Re: LKMM litmus test for Roman Penyaev's rcu-rr

From: Linus Torvalds
Date: Wed May 30 2018 - 18:01:21 EST


On Wed, May 30, 2018 at 2:08 PM Alan Stern <stern@xxxxxxxxxxxxxxxxxxx> wrote:
>
> Indeed. The very first line Linus quoted in his first reply to me
> (elided above) was:
>
> Putting this into herd would be extremely difficult, if not impossible,
> because it involves analyzing code that was not executed.
>
> It should be clear from this that I was talking about herd. Not gcc or
> real hardware.

So what does herd actually work on? The source code or the executable,
or a trace?

I found the herd paper, but I'm on the road helping my daughter in
college move, and I don't have the background to skim the paper
quickly and come up with the obvious answer, so I'l just ask.

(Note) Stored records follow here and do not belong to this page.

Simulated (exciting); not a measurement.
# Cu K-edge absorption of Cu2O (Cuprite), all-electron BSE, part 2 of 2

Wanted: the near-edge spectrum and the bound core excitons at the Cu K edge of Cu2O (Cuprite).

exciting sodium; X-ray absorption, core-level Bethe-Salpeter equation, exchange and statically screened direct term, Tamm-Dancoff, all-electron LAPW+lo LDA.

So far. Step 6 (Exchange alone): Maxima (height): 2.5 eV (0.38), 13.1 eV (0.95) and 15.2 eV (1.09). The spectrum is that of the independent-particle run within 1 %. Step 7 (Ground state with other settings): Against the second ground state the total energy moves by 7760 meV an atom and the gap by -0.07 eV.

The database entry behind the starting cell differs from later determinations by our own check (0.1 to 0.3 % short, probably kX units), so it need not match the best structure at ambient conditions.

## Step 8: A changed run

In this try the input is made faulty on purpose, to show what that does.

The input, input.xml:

Because I really think that from our memory model standpoint, we
really do have the rule that

load -> cond -> store

is ordered - even if the store address and store data is in no way
dependent on the load. The only thing that matters is that there's a
conditional that is dependent on the load in between the load and the
store.

Note that this is *independent* of how you get to the store. It
doesn't matter if it's a fallthrough conditional jump or a taken
conditional jump, or whether there is a joining.

The only thing that *does* matter is whether the conditional can be
turned into a "select" statement. If the conditional can be turned
into a data dependency, then the ordering goes away. That is why it
was relevant whether "C" contained a barrier or not (it doesn't even
have to be a *memory* barrier, it just has to be a barrier for code
generation).

Note that the "C doesn't even have to have a memory barrier" is
important, because the orderin from load->cond->store doesn't actually
have anything to do with any memory ordering imposed by C, it's much
more fundamental than that.

> Preserving the order of volatile accesses isn't sufficient. The
> compiler is still allowed to translate
>
> r1 = READ_ONCE(x);
> if (r1) {
> ...
> }
> WRITE_ONCE(y, r2);
>
> into something resembling
>
> r1 = READ_ONCE(x);
> WRITE_ONCE(y, r2);
> if (r1) {
> ...
> }

Correct.

What matter is that the code in C (now called "..." above ;^) has a
build-time barrier that means that the compiler cannot do that.

That barrier can be pretty much anything. The important part is
literally that there's a guarantee that the write cannot be migrated
below the conditional.

But I don't know what level 'herd' works on. If it doesn't see
compiler barriers (eg our own "barrier()" macro that literally is just
that), only sees the generated code, then it really has no other
information than what he compiler _happened_ to do - it doesn't know
if the compiler did the store after the conditional because it *had*
to do so, or whether it was just a random instruction scheduling
decision.

Linus